The Grind, The Twin and What Comes Next.
Exploring how the shift from knowledge hoarding to knowledge flow is reshaping work, collaboration, and our role in the age of AI.
Imagine a digital version of yourself. A precise, tireless twin that writes like you. Speaks like you. Negotiates like you. Decides like you.
In some sectors, this isn’t science fiction anymore. You already know that:
Sales reps already have AI copilots that mimic their pitch styles.
Customer service agents work alongside bots that replicate their tone and empathy cues.
Analysts in finance and consulting use AI that drafts reports and forecasts in their voice.
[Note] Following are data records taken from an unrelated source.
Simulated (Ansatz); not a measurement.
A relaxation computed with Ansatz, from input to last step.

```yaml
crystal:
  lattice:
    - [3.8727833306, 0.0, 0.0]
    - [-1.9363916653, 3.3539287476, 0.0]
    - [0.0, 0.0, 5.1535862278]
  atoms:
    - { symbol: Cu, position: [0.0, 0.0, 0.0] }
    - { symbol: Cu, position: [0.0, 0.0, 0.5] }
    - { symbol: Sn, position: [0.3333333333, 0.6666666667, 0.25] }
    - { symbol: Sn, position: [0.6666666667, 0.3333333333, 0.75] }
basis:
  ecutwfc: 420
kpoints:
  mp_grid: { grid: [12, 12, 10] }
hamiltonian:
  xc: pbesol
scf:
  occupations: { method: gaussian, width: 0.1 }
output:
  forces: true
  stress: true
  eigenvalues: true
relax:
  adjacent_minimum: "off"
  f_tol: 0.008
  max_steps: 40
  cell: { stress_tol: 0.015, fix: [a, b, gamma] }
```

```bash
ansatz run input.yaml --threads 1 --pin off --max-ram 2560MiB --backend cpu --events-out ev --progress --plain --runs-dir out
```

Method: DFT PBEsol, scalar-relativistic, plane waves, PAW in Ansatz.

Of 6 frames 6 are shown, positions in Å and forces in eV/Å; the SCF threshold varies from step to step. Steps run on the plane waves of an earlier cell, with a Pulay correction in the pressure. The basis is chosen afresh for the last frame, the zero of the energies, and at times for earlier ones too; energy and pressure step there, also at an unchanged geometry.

The AI twin is creeping in where workflows are structured, repeatable, and measurable. That makes more jobs eligible than most people think. McKinsey estimates that roughly 20% of today’s work activities could be automated with current AI – a much larger share than people expect when they think of automation.
This is however meaningless to me, especially if it is phrased to scare people away.
Meaningless because multiple moving parts are at play here:
AI adoption is nowhere near massive and when it is adopted, it is usually to augment or speed up human work. According to McKinsey, only 21% of organisations had embedded AI in multiple business units as of 2023, with most deployments focusing on augmentation rather than replacement.
AI evolves: its agentic form is only a beginning, while the broader singularity will happen, though every day seems to bring a new predicted date.
The impact of AI depends as much on human choices, regulations, and social norms as it does on the technology itself. The World Economic Forum calls this the “governance gap”.
The world of work cannot stand still, though.
If AI evolves, so should the world of work. So should our conception of work. So should our relationship with technology.
The world of work has already been through evolutions (as discussed here), but we confined technology to a role of enabler. Decision-making power remained human. In other words, the relationship we’ve been building with technology - and the definition of progress we’ve derived from it - is a servile and asymmetric one.
And yet, the grind has always been more than survival. The long nights, the missed weekends, the effort poured into work – these are the crucibles where meaning is forged. Struggle gives victories their taste. Even when technology lightens the load, people cling to effort as a source of identity. If AI were to trip work of its friction, would we celebrate, or quietly mourn the loss of purpose that comes from striving?
What if we were to reverse the terms of the relationship?
Imagine yourself at work following the orders of an AI manager. Imagine a human-less business, entirely run by AI-powered humanoids, competing with human-driven companies.
Futuristic -and often dystopian- stories are aplenty. Not so many can profoundly reshape our work-centric society.
Moving work as we know it to the periphery would be not a shift, but a complete departure from where we stand. At its core, it could be our most liberating moment: moving from freedom through work to freedom from work – or freedom to work. This undoubtedly requires us to overcome multiple barriers:
A philosophical barrier: as a species, what becomes our purpose?
An ethical barrier: as a society, how do we distribute value fairly? The IMF warns that AI could widen inequality if governance lags behind adoption.
A mental barrier: as an individual, what gives me purpose if I do not work – or if I work for an AI creature?
Let’s be real: to get there, the web of implications is impossible to disentangle. Economies are interdependent. Financial systems are interlocked. And such a bold move could only be ever happen through collective and synchronised effort – and occurrences of humans working as a single community are rare.
That said, future forms of AI clearly open up opportunities to reshape parts of our society. I will phrase it very cautiously:
AI has the potential to make the world a less tough place for many.
But for now, the path forward is more pragmatic than radical. AI is not replacing humanity wholesale. It is nibbling at the edges, automating tasks rather than entire lives. This means the human edge still matters: creativity, judgement, resilience, and the ability to endure the grind when things don’t go according to plan. In the present tense, that is still our competitive advantage.